Saturday, June 14, 2014

In Which I Maybe Overshare

Ever since that dude decided that females deserved to die because they didn't openly invite him to play with their junk, I've been paying much more attention and noticing--aghast at times--how obsessed people are with gender.

I find it really bizarre. Period. Personally, it makes no sense to me whatsoever, although I care enough that I have actually asked people to think of me as not being female because I don't think of myself as being female.  At all.  Or male. I don't know what either of those things mean because it seems to be cultural and arbitrary.

Thinking of someone as a gender brings all these predefined conditions along with it, and I don't think anyone should be subjected to someone else's ignorance.

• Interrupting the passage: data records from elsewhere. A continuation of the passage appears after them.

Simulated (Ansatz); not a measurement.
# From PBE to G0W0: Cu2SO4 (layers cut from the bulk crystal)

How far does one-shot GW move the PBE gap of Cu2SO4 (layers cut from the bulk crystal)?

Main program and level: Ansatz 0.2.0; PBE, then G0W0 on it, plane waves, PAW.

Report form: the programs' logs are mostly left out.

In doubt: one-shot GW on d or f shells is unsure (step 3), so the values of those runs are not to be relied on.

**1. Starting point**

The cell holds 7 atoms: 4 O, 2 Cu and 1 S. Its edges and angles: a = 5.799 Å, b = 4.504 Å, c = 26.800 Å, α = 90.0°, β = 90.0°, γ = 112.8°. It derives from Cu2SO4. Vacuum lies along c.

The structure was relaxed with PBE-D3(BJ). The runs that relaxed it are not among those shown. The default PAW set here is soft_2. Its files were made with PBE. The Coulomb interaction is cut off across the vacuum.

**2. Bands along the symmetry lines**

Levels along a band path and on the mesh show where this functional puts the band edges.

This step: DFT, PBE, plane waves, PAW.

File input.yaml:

To add to the frustration, people have trouble differentiating gender from sexuality, so gay couples constantly get this "which one is the man" thing.  That's like asking two apples which one is pretending to be an orange, or two oranges which one is pretending not to be an orange.  It makes no sense.

And then, if you're a genderless pan- or bisexual who often has long periods of being rather unconcerned about anything of the sort, people just think you're confused.  But I'm not confused, at least, not about that.  I see beings.  Beings who have particular bodies for a little while.  What does the form matter? What do the pieces matter?  When you take away the arbitrary, what do you have left?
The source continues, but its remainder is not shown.